January 20, 2010
My daughter was tested twice this week on her scientific knowledge.
Over the weekend she was part of a team that competed in a Science Olympiad. She also had her final exam for her first semester.
The difference is striking. She studied hard for her science exam and did well but she’s talked non-stop about the competition. As she and her teammates rode the bus home they talked about what they needed to work on for next time. They identified areas of weakness and identified teachers and other resources to help address them.
I’m sure there are many differences between the two situations but one of them is the relationship between the students and the teachers. In the competition, the students and the teachers are on the same side. They are working together to master material that will be tested by some third party.
I struggled with this (and think I mostly succeeded) as a math teacher. The students know that this person teaching them is also the person creating the test and grading the test – how could that teacher possibly be on their side?

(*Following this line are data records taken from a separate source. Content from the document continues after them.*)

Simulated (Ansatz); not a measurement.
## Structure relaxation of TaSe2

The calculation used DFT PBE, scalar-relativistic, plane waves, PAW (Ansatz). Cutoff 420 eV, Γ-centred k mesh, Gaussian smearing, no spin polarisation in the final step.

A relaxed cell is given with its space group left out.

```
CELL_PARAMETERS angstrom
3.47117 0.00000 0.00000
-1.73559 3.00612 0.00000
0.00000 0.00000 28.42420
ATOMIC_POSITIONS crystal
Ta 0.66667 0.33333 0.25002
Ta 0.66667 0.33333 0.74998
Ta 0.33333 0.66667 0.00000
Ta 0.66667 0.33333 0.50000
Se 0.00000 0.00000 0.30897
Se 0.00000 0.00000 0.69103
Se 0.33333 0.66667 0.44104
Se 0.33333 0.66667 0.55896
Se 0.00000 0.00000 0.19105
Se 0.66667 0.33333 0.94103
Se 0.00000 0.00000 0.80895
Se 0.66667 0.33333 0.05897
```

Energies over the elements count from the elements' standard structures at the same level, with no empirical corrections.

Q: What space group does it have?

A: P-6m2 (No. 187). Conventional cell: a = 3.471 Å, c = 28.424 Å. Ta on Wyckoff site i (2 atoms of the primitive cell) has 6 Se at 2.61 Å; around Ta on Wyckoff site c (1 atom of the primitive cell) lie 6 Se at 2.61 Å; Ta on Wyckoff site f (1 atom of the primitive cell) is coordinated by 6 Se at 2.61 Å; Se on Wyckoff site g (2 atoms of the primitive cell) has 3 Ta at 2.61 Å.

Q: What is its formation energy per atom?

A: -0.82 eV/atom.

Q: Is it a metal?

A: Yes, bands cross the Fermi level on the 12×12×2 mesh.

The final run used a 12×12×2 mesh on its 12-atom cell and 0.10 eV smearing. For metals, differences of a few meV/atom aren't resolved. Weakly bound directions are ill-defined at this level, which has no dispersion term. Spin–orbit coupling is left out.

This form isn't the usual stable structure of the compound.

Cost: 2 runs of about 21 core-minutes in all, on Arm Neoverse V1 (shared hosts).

And yet I was. I defined "their side" as meaning that I was committed to them learning and falling in love with the material. If I could do that, then a decent grade was almost always assured.
I once worked in a restaurant where the owner explained to me that one of the secrets to his restaurant’s success was low staff turn over. In real terms, it cost him money. So even though he worked to train, evaluate, and manage the employees — he was on their side.
What about in your work? What does it mean for managers to be on the same side as the people they manage? How would your work and your customers benefit? Whose side are you on?